Australia’s largest listed renewable energy company, Infigen Energy, is battling to retain investor confidence.
Local revenues are suffering from low prices for electricity and renewable energy certificates, and offshore sales are eroded by the strong currency and the need to repay debts and production tax credits given as a form of subsidy to wind farm owners in the US.
The former satellite of the failed merchant bank Babcock & Brown reported an interim loss of $34.4 million on Friday and downgraded its revenue guidance. Infigen shares have since dived 26 per cent, closing down 1.5¢ yesterday to a new low of 34¢.
Infigen, which operates wind farms in the United States, Germany and Australia, including the Capital farm near Canberra, has stated net asset backing of 44¢ a share but in a scathing note issued after the result, Credit Suisse analysts gave the units an implied value of just 20¢ each.
For the first time Infigen’s earnings presentation included detailed coverage of the production tax credits issue, which has reduced cash flow and weighed on its share price.

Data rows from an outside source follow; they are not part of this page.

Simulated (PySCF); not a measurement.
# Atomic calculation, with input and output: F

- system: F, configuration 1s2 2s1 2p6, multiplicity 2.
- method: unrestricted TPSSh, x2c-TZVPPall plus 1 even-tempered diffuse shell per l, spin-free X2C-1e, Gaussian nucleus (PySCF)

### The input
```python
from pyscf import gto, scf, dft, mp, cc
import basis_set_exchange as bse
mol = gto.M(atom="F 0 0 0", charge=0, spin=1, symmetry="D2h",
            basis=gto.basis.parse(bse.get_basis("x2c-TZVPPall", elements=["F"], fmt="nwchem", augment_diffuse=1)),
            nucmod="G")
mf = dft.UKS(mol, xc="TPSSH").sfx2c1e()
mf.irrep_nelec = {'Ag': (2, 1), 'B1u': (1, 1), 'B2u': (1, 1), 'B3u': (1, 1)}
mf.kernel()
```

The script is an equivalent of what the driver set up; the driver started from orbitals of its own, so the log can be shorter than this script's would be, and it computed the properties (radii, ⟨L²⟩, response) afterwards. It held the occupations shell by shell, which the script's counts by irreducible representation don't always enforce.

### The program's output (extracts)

So-called US ”tax equity” appears as a $709 million liability on Infigen’s balance sheet which, on top of debts of $1.3 billion, appears stretched given net assets of $684 million.
UBS analysts noted operating cash flow in the December half was zero, meaning no debt could be repaid. Investors consider the tax credits a form of debt – a call on the revenue stream from US wind farms, ranking ahead of unit holders.
Andy Gracey, a portfolio manager for Australian Ethical Investments, which sold out of Infigen last year, said the effect was a ”cash sweep” in the US that spooked investors, who were ”not seeing anything for themselves”.
Mr Gracey also said Infigen faced higher maintenance costs than expected as its wind turbines came off warranty.
UBS noted Infigen’s wind farms now had operating costs as high as $20 per megawatt hour – higher than coal, without any fuel cost.
Infigen’s chief executive, Miles George, said this week the production tax credits was not a new issue, but he told BusinessDay the outlook was gloomy.
”There isn’t the prospect for growth … in the current market environment. With electricity prices low and REC prices under $30, there is not a signal for investment in renewables in this country.”
He rejected suggestions from Credit Suisse analysts that Infigen had changed its accounting treatment of unsold renewable energy certificates to shore up its banking covenants.
”If in fact we’d stayed with our old policy … we still would have met the [six-monthly] covenant but would have been in a slightly better position.”
However, Mr George is believed to have told investors at a briefing yesterday that Infigen’s loan covenants could be tested under certain negative electricity price scenarios.
Infigen is hoping to diversify into solar energy and is one of four shortlisted applicants in the photovoltaic stream of the federal government’s Solar Flagships program, in consortium with Suntech, a Chinese firm.